A world of impact craters

Posted by on July 10, 2013 in Igneous Rocks | 0 comments

If you want to talk about a relatively new topic to investigate pick the subject of impact craters.  Impact craters have been talked about for many years but it wasn’t until the second half of the 20th century that several were located in North American and research began.  After all, we have great examples of impact craters to study for comparison as seen on the Moon, Mercury, Venus and Mars.  A view of the Moon through a pair of binoculars or telescope will allow you to see the composition of an impact crater.

The Moon only has 1.6th of the gravity as we have on Earth so meteors or asteroids falling toward the Moon are not burned up in the atmosphere as here on Earth.  Although we have not observed any new craters formed on the Moon, impact crater history is well established.  If you take a look at a crater, you will see the crater with a ridge around the outside of the rim.  You may also see a central peak in the middle, caused by a rebound of material splashing up after the impact.  With many craters, you may be able to also observe material thrown outward of the crater known as ejecta.  Not observed unless you were able to visit the area and explore the material in and around the crater would be brecciated (broken and later rehealed) rock and shocked quartz.

Ok, let’s put the above paragraph into perspective to an event that we all have witnessed or created.  How many of us have thrown a rock into a lake or pond?  What a treat to see how far we could throw it or perhaps how many times could we skip the rock across the water.  But, did you observe the reaction with the water as the rock hit the surface.  A “crater” forms in the water at the instant the rock hits the surface; water is   rebounded outward next to the “crater” and a small dimple of water is shot into the air where the rock entered the water.  The size of the rock would influence how high and far the ripple marks went across the water (shock waves).  Perhaps the angle that the rock entered the water influenced some of the above features.  This principle also pertains to impact craters on any planetary body including the Earth.
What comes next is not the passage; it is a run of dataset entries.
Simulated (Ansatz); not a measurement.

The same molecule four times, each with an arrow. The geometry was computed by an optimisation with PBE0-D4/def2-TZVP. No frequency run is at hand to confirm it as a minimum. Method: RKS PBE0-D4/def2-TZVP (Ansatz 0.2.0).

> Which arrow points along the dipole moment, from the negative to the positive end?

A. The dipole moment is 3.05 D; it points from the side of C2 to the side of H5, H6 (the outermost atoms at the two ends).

As geologists began to recognize the present-day features of earthly impact craters, more of these structures began to be identified.  Scientists began to realize that these events left more scars on our landscape more than earlier thought.  Suddenly there were a somewhat lengthy list of confirmed crater and another list that have yet to be confirmed.  Any yes, how those impact crater that are yet to be discovered.  At least on the East Coast, any craters that were formed  more than 350 million years ago may have been altered or destroyed by later continental collisions or riftings.

A list of known and unconfirmed craters in North America is listed at http://en.wikipedia.org/wiki/List_of_impact_craters_in_North_America.  Links to the individual crater with more information can be followed by clicking on the crater name.

I would like to highlight several of the confirmed craters.  Tennessee actually has two craters.  The most famous is lynnCreek Crater located near Gainesboro.  The crater was created about 360 million years ago (mya).  The  crater is a shallow saucer-shaped depression measuring 3.8 km in diameter.  Depth is 150 m with  a large central cone.  The limestone and dolomite laying in the center of the crater have been thrown upward about 300 m.  It is estimated that the body striking the crust here was traveling 11.2 – 72 km/second.  The Geological Society of America has published a report about this crater.

The second impact crater in Tennessee is the Wells Creek Crater.  The crater is 12 km in diameter and formed during the Jurassic Period (200 mya or another surrounding geologic period.  What this crater is known for is the shatter cones found in the rocks within the crater.  The finest examples of these in the world have been identified from here.  These cones as they appear in the rock were created by the shock waves passing through the bedrock, fracturing the rock in a patterned “cone” shape.

Moving to Ohio, the Serpent Mountain Crater is located in Adams, Highlands and Pike counties.  The crater is about 8 km in diameter and the best date it was formed is placed less than 320 mya.  There is a central peak, transition zone and a trough-shaped rim present.  The bedrock has been brecciated and rehealed with minerals due to the impact.

The closest impact crater to us is known as the Chesapeake Bay Crater.  Located in the southern reaches of the Chesapeake Bay in Virginia, this crater was formed 35.5 mya.  The crater is 90 km in diameter and 1.3 km deep.  The crater was discovered in  1983 when ejecta material was observed in well borings off the coast of Atlantic   City.  In 1993, oil exploration in the area of the crater confirmed its presence.  Presently, researchers are drilling into the center to establish if the cosmic body is still present or if it vaporized upon contact.  Certainly if you were in York County 35.5 mya, that would have been the leading  headlines in the newspaper the following day.

Finally, the leading theory to why the dinosaurs became extinct was a asteroid collision.  It is believed that the 170 km diameter Chicxulub Crater in the Yucatan was the main focus of the extinction.

Sometimes, the body striking the Earth is referred to as bolides.  There are several different definitions of bolides in both astronomy and geology.  In astronomy, a bolide is a meteor that breaks into smaller fragments.  In geology, a bolide is a body that strikes the Earth (a meteorite).

Watch out for a future blog on a local cosmic body known as the Shrewsbury Meteorite.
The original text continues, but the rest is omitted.